If you've got the right equipment, the next step is to check the submission requirements for the various libraries. These will vary from place to place. Some companies allow you to upload low-compression JPEG files directly to the site, while others require you to send in large uncompressed TIFF files on a CD or DVD. All of them will want to check that your work is of sufficient quality before they accept it, so you should put together a small portfolio of your best shots. These should be as varied as possible, and include generic product shots, landscapes, portraits, action and lifestyle photos.
At this point it is important to note that all stock photo libraries will require that you have full ownership of the photos you submit, and that you have permission to use those images commercially. It's important to make sure that your photos don't include anything that is already copyrighted, and this includes product logos, brand names, and even some shapes. Sometimes these can be quite surprising. I had a photo of London including the new City Hall rejected by a stock library because the building itself is a copyrighted design.
For photos of people, it is important to get formal permission from the subject to use the image commercially. This is usually via a model release form, which the model must sign to give you formal legal permission to use the photo. Stock libraries will usually not accept photos of people unless they are accompanied by a signed model release form. Most of the libraries have model release forms available for download on their websites. Download one, print off a dozen or so copies and keep them in your camera bag.

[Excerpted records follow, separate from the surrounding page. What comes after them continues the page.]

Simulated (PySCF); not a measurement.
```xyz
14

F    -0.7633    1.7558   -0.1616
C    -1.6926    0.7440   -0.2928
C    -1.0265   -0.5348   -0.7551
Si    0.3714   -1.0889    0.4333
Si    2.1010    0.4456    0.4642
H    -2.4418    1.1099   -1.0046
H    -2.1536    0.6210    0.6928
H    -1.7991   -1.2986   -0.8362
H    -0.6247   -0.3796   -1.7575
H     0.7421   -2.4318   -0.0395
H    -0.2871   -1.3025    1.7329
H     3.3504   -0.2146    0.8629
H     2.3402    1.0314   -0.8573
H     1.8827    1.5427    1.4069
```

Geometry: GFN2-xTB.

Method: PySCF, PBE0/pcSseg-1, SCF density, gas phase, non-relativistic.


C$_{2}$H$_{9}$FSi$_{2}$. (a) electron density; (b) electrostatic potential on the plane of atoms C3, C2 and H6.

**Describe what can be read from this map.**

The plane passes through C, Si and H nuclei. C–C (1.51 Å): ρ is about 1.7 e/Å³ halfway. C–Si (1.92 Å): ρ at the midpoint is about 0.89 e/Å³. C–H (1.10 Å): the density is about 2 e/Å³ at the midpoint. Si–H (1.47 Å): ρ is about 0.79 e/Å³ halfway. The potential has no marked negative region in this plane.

Once your work has been accepted, most of the libraries will give you the option to select what type of licence you wish to apply to it. What this means is whether the photo will be sold to a single user for a one-time use, usually for a single large fee, or whether it will be made available royalty-free, so that it may be used by several different customers over many sales, but usually for a smaller fee each time. Read the details of each company's licence terms carefully, because this will affect how your photos sell, and also how much money you make from them. The libraries themselves make their money by charging a commission each time one of your photos is sold, so be sure to check how much of a cut they are taking. The larger, more professional companies have very reasonable commission rates, which is why they are so popular.